In academic terms, the available evidence is primarily qualitative: curriculum intent, specialist staffing, and external compliance inspection. If you are comparing several small London preps, it is sensible to ask each school the same practical questions: how reading and writing are taught in the early years, what interventions look like in Key Stage 2, how mathematics challenge is managed for the most able, and what senior-school preparation includes in Years 5 and 6.
The curriculum is structured around the expected primary subject range, with explicit subject pages for areas including mathematics, music, and IT and computing. In mathematics, the stated intent is daily mathematical opportunities through focused teaching, play, and cross-curricular work, with an emphasis on problem-solving and conceptual understanding.
IT and computing is described in practical terms, with pupils using devices and tools such as iPads, programmable robots, and digital cameras, alongside a progressive skills approach. For families who care about early digital literacy, this matters because it signals a hands-on model rather than computing as an occasional add-on.
Music appears to be a signature area. The school describes music as a core element, and notes that most pupils have individual vocal or instrumental lessons, with progression up to ABRSM Grade 6 and beyond for some. The implication for families is twofold: children who are already musical can develop quickly with structured tuition, and children who are not yet confident can still access music as a normal part of the school day rather than a rare enrichment activity.

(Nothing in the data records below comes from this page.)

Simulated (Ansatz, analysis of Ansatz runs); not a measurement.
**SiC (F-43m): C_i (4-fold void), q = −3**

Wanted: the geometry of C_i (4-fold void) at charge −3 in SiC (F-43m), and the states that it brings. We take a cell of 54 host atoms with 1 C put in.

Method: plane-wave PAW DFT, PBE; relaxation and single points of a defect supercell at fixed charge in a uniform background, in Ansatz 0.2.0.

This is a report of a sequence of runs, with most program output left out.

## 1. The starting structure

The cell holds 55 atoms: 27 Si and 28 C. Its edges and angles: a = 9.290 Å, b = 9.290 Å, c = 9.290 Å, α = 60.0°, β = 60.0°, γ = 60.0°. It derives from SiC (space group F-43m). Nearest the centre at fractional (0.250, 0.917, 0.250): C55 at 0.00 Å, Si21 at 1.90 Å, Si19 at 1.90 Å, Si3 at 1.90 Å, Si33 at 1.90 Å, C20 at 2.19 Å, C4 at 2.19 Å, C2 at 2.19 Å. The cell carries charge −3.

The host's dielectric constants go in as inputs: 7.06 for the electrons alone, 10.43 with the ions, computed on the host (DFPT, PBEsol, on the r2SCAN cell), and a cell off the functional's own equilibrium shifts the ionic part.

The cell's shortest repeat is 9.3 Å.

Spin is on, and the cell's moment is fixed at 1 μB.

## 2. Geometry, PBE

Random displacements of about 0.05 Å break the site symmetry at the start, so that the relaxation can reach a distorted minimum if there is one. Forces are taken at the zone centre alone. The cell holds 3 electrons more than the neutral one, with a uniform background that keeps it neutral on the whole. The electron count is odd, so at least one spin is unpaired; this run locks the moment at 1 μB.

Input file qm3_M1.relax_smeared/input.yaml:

This is a prep with an explicit 11+ purpose. The school positions itself around preparing pupils for senior school entry at 11, and its Future Schools section frames progression for first-choice offers and awards.
Because the school’s published detail is presented visually rather than as a text list of destination schools and numbers, the practical step for parents is to treat senior-school outcomes as a core admissions question, not a footnote. Ask which senior schools are regular destinations, how many places are typically secured at each, and how the school supports different routes, for example selective tests, interviews, and scholarship preparation. If your child is aiming for a particular type of senior school, you want to see alignment between that target and the prep’s track record, not just general confidence.
Admissions are direct, and the school encourages early engagement. Registration is listed as available “any time from birth”, which is a strong signal that places can be planned well in advance, even if many families engage later when moving into the area.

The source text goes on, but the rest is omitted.